Mladic's trial is the last at the International Criminal Tribunal for the former Yugoslavia, which was set up in 1993 to prosecute crimes committed in the Balkan wars of the early 1990s.

Over 24 years, it has sent dozens of war criminals to jail — from lowly soldiers and prison camp guards to former Bosnian Serb leader Radovan Karadzic — and it developed key jurisprudence in prosecuting atrocities.

Mladic, who insists he is innocent, faces a maximum life sentence if convicted Wednesday of crimes including genocide.

What the Yugoslav court hasn't done, however, is stop such crimes from happening. Allegations of mass murders and persecutions from the past and present are mounting around the world — from Sri Lanka's bloody civil war to the carnage in Syria to abuses seen against Rohingya Muslims who fled by the hundreds of thousands as their towns and villages were torched in Myanmar.

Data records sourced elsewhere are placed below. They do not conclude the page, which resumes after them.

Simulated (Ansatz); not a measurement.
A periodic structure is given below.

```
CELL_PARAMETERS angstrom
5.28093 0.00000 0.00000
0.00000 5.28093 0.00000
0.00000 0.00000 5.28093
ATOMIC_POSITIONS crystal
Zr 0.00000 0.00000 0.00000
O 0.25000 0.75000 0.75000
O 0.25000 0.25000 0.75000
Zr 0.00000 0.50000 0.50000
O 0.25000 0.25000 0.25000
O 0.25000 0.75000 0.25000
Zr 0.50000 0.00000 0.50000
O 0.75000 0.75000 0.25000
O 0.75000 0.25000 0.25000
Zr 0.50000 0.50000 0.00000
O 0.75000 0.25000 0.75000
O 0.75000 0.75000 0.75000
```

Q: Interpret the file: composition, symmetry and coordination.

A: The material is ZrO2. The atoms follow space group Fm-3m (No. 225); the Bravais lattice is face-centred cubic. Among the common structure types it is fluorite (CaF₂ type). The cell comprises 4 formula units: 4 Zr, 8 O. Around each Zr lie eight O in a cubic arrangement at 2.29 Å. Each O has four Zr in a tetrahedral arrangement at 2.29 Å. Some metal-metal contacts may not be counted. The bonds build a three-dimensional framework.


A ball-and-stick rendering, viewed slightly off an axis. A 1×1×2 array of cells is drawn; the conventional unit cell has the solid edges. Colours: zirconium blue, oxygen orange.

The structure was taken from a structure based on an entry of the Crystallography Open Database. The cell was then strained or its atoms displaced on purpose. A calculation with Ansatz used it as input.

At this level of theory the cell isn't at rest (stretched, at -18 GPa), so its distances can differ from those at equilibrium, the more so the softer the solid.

This means the list of locations for future temporary courts is growing ever longer. Just this week, a report by the U.S. Holocaust Memorial Museum and the advocacy group Fortify Rights found there is "mounting evidence" of genocide against the Rohingya. U.S. Secretary of State Rex Tillerson said the U.S. was deeply concerned by "credible reports" of atrocities committed by Myanmar's security forces and called for an independent investigation.